Braukaiser did some experiments here: http://braukaiser.com/wiki/index.php?title=Lactate_Taste_Threshold_experiment

Personally I've been using Lactic Acid 88% now over the past bunch of beers I've made and I haven't really detected it in the flavor for the mostpart but I have noticed a significant improvement in my beers. I tend to think it also might come down to the type of beer. For example, the only time I seemed to detect a bit of the lactic "tartness" on the back of my tongue was with my latest Amber Ale. It was very subtle, and perhaps it wasn't the lactic, but it seemed to taste like when people describe tasting lactic in their beers. I used a total of 4.35ml of lactic acid. However, I've not tasted this on any other beer I've used it in whatsoever. The highest amount I've used was in my IPA and that was 5.5ml and I didn't taste it at all, not in the slightest, the beer was great. I usually only use .5ml for the sparge water with the rest being in the mash.

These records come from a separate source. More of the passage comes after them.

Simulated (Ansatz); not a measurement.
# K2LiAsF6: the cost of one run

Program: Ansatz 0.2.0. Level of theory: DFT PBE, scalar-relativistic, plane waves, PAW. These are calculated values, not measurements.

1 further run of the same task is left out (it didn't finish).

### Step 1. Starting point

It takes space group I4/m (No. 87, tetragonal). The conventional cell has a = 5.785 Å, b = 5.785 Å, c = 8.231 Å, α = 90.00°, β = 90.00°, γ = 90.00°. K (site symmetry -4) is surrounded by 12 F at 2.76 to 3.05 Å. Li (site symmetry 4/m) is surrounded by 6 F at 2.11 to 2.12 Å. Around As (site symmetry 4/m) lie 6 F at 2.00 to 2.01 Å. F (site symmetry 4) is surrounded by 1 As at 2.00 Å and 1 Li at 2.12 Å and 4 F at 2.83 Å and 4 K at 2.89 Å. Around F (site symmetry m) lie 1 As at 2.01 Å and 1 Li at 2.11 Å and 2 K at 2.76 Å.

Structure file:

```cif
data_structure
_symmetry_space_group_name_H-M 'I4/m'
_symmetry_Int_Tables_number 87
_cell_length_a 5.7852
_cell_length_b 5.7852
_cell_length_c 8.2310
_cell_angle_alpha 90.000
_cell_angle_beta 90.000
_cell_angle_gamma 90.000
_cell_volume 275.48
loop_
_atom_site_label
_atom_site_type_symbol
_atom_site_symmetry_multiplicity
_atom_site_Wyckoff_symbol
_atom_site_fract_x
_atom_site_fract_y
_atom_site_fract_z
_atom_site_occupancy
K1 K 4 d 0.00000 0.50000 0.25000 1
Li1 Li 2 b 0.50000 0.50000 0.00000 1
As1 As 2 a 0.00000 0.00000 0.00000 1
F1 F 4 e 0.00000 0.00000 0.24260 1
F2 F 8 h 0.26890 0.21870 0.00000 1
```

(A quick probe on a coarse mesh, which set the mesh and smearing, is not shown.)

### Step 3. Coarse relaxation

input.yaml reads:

Most recently I used lactic acid in my hefeweizen, which normally has a tart taste that I've been dealing with trying to eliminate, and the beer came out the best it's ever been. I did also use O2 aeration though which was also a first for my hefeweizen.

So, overall I don't think it's really detectable unless one uses noticeably too much. I personally wouldn't ever go past 5.5ml total for my 5 gallon batches. I've also been lessening the amount used a bit, trying to keep it under 4ml total where possible. So basically I only think I've ever noticed it once in close to 10 batches and it might not have actually been the lactic acid for all I know.


Rev.
 
While I don't necessarily agree with it (I think you can go higher), I recall the number being around 7 ml per 5 gallon batch but maybe I'm remembering things incorrectly.
 
Thanks guys. I've been using 3ml in a Pils to bring my PH down to 5.4 but I want to go a bit lower around 5.2-5.3 so another ml shouldn't hurt.
 
Thanks guys. I've been using 3ml in a Pils to bring my PH down to 5.4 but I want to go a bit lower around 5.2-5.3 so another ml shouldn't hurt.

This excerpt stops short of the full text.